Death Valley National Park is a unique park offering a diverse landscape covering deserts, mountains, canyons, dunes, and salt flats. With Badwater Basin, the lowest point in North America situated in Death Valley, the climate is tremendously hot and dry, contrasted by winter when the peaks are covered in snow. Regardless of its name, this national park is full of life and a designated wilderness area, home to wild animals and flora.
When visiting Death Valley National Park it may be surprising to realize that only 1% of the desert is actually covered with sand. However, the park does have 5 different sand dunes, with the highest being the Eureka Dunes. The most popular being the Mesquite Flat Sand Dunes, this is likely because they are located at the center of the park, and are the most accessible. The wilderness at the sand dunes is protected and with good reason, as the 100 foot Mesquite Flat, is home to different species of rodents, birds, and snakes, making it a perfect location for research. The views from the dunes and the surrounding mountains are spectacular, but even more so at sunrise and sunset.
With the sand constantly shifting by the winds there is no official trail to follow, so visitors have to find their way to the highest point. For adrenaline junkies, the Mesquite Flat Sand Dunes are the only dunes offering sand-boarding opportunities. The Mesquite Flat Sand Dunes is a very popular site, and it can get really busy. The car park close to Stovepipe Well’s Campground fills up fast, so visiting early is recommended to avoid both the rush and the heat. Temperatures at the dunes can be intolerable for some in the hottest months and in winter the landscape changes as the highest parts of the dunes are covered in snow. While visiting in Spring and Fall is possibly a happy medium, the weather is still very hot, so carrying water around the park is a must all year round.
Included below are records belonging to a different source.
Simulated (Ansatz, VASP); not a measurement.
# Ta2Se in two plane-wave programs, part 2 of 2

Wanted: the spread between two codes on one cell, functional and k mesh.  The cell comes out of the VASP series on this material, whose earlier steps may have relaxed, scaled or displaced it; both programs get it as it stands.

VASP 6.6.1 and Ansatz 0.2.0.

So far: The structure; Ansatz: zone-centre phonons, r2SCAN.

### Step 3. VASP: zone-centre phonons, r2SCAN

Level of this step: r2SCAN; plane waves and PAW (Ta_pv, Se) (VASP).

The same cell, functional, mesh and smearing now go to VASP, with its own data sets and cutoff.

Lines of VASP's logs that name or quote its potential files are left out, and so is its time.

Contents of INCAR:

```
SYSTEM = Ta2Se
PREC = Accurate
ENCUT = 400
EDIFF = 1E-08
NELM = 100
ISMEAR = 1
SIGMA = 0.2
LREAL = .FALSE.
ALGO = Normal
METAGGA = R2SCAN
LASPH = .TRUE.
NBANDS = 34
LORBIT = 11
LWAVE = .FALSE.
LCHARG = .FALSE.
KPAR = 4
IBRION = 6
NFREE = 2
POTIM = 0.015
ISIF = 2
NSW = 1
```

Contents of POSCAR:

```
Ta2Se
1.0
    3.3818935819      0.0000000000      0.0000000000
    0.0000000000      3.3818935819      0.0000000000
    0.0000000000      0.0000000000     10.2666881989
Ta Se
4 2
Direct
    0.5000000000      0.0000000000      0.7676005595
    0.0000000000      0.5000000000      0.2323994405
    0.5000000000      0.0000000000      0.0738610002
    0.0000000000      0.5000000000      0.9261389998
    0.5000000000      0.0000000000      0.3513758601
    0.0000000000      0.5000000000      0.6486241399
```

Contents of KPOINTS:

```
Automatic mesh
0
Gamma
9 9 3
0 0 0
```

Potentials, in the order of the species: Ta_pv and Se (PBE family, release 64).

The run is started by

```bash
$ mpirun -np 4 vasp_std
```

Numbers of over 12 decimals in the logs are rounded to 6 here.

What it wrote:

A spur off the main-road at Death Valley offers a wonderful scenic experience. The Artists Drive is a one way 9-mile road leading from South to North, passing through canyons and crossing over the colored mountains. The soil on the mountain contains rich metals (irons, manganese) which have oxidized and tinted the sand with vivid hues, earning the drive its artistic name. Along the way, visitors can pull over and take in the incredible views of the mountains and the Badwater Basin close by. Artist’s Palette, the most popular viewpoint, can be reached 5 miles into the drive. A short walk from the parking lot, leads to the mountainside with purple, blue, yellow, and green tints, resembling a palette, hence the name. Starting off Badwater road, the journey takes around 45 minutes or longer depending on the number of stops. If driving on the curvy road, going up hills, and down sudden drops isn’t thrilling enough, the views make the drive worthwhile, as every moment is picture-perfect, especially when wildflowers are in full bloom.
At 282 feet below sea level, Badwater Basin is the lowest elevation point in North America making the climate at the Basin extremely dry. This is contrasted nicely by the high mountains in the distance. The Basin formed through seismic changes in the earth’s crust over the years. The flat land at the bottom of the basin is covered in salt, left from evaporated water. The basin’s name comes from the fact that any water lying in the basin is so salty, that not even animals would drink it, thus making it bad water. When it rains significantly, the basin has a thin layer of water forming a small pool, but this never lasts long due to the dry climate. While Badwater Basin can be visited all year long, it is recommended to avoid summer especially if you intend to walk over the salt-flats and the pool (in the rainy season). Visitors can also visit the nearby salt polygons. Being one of the most popular spots in the park, the area can get busy with parking posing a challenge.
Covering 3.4 million acres, there is no doubt that Death Valley National Park offers an infinite number of remarkable sights. With the Badwater Basin being a rite of passage for all visitors, and with a hike on the sand dunes being a must, the park is guaranteed to offer a pleasant experience for visitors of all ages and abilities. With the entrance fee being $30 for a seven-day pass, visitors can also spend the night in one of the numerous camping grounds or at the nearby lodgings.